Calculating an Employer's Unemployment Insurance Contribution Rate

The U.S. Department of Labor recently released their July 2016 to September 2016 report on the status of the Unemployment Insurance Program. Additionally, Utah sent notification of 2017 contribution rates to all employers. 1 out of 5 employers were able to access this information the very next day by opting into Electronic Correspondence at

These new rates became effective Jan. 1, 2017. Employers will see the new rates when they file their report for January to March wages in April 2017.

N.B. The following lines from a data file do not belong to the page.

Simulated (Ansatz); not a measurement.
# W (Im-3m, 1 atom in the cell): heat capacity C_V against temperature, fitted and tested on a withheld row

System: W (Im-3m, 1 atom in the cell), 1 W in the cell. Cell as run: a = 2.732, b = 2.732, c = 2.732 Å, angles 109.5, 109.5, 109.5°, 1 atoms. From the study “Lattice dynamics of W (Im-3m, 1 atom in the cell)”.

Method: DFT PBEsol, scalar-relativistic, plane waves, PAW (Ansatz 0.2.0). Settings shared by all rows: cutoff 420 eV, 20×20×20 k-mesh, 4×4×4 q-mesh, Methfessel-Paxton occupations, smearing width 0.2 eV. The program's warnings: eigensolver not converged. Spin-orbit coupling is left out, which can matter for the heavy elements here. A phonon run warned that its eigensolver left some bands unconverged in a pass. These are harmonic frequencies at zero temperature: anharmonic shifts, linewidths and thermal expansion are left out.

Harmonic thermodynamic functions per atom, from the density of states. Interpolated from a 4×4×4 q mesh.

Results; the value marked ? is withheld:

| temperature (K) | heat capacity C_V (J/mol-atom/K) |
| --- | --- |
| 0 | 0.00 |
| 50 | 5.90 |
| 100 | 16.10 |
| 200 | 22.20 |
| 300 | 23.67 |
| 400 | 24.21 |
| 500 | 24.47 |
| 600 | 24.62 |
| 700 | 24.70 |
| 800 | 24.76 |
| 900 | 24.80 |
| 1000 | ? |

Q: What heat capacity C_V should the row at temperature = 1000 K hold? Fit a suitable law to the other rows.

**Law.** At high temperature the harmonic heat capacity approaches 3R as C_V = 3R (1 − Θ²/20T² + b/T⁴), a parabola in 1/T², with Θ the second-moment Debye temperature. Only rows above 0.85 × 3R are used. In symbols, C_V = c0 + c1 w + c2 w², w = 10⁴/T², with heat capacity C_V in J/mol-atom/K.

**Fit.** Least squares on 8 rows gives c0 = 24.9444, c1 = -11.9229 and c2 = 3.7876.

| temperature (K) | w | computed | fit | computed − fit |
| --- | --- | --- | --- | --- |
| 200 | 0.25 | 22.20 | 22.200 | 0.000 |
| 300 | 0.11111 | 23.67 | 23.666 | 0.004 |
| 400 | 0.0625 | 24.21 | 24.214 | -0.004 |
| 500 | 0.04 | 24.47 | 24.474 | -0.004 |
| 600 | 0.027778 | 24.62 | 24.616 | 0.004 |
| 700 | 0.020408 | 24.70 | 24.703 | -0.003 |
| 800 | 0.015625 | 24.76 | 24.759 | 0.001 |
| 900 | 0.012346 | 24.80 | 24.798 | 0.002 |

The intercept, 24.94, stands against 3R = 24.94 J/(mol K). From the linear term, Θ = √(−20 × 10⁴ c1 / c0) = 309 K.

Thanks to the effective management of our state legislature and the growing economy, Utah’s trust fund continues to be the 4th healthiest in the nation. This fund is used to pay benefits to eligible individuals. A healthy fund means that we have a robust enough balance to weather another significant increase in people claiming unemployment and that we’re not collecting more from employers than is necessary.


There are four things that go into calculating how much an employer will pay to cover their workers with Unemployment Insurance: 1) the taxable wage base, 2) the social cost rate, 3) the benefit cost ratio, and 4) the reserve factor.

When assessing liability, there is a trade-off between the taxable wage base and the rate. Taking both into account, Utah ranks 14th for lowest average tax rate on total wages. For every $10,000 in wages paid, employers pay about $49 for unemployment insurance coverage (just under 0.5 percent of payroll). This has continued to drop incrementally from $65 one year ago.

1) Taxable Wage Base

An employee could earn $50,000 in wages during the year, however, employers would only pay unemployment contributions on a portion of those wages. For 2017, Utah’s taxable wage base will increase by 2.8 percent to $33,100. Anything above that amount is not considered taxable for unemployment purposes. By statute, the base is indexed to go up or down according to average wages in the state. This increase is indicative of the growth we’ve seen in Utah’s economy and is caused by an increase in the amount of wages that are now being insured.

2) Social Cost Rate

This is considered the minimum employer rate and remains unchanged at 0.2 percent for 2017. It is primarily made up of unemployment benefit costs that were paid and could not be attributed to one particular employer. For example, if an individual quits for compelling family reasons and meets all other eligibility requirements regarding availability for work. With the new taxable wage base, 75.8 percent of Utah employers qualify for the minimum rate and will pay up to $66 per employee for the year.

Note: The next two elements only apply to the 24 percent of Utah employers that do not qualify for the minimum rate because they had some liability for unemployment benefits in the last four fiscal years.

3) Benefit Cost Ratio

The benefit cost ratio is a calculation of total unemployment benefit liability divided by total taxable wages for a four-year period. In 2017, the look-back period shifted forward one year to evaluate activity occurring from July 2012 through June 2016. The 1 out of 4 employers that are impacted by this generally experienced less unemployment claims being filed against them in the new addition of 2016 compared to last year’s inclusion of 2011 and, combined with the increase in total wages, will see this ratio improve.

4) Reserve Factor

When the state trust fund balance falls within a range specified by the legislature, the reserve factor is set at 1.0. When the balance goes below this range, the reserve factor increases. When it goes above the range, it decreases. For 2017, the balance was slightly above the range. This caused the reserve factor to be set at 0.95, effectively giving those impacted employers an automatic decrease in their contribution rate.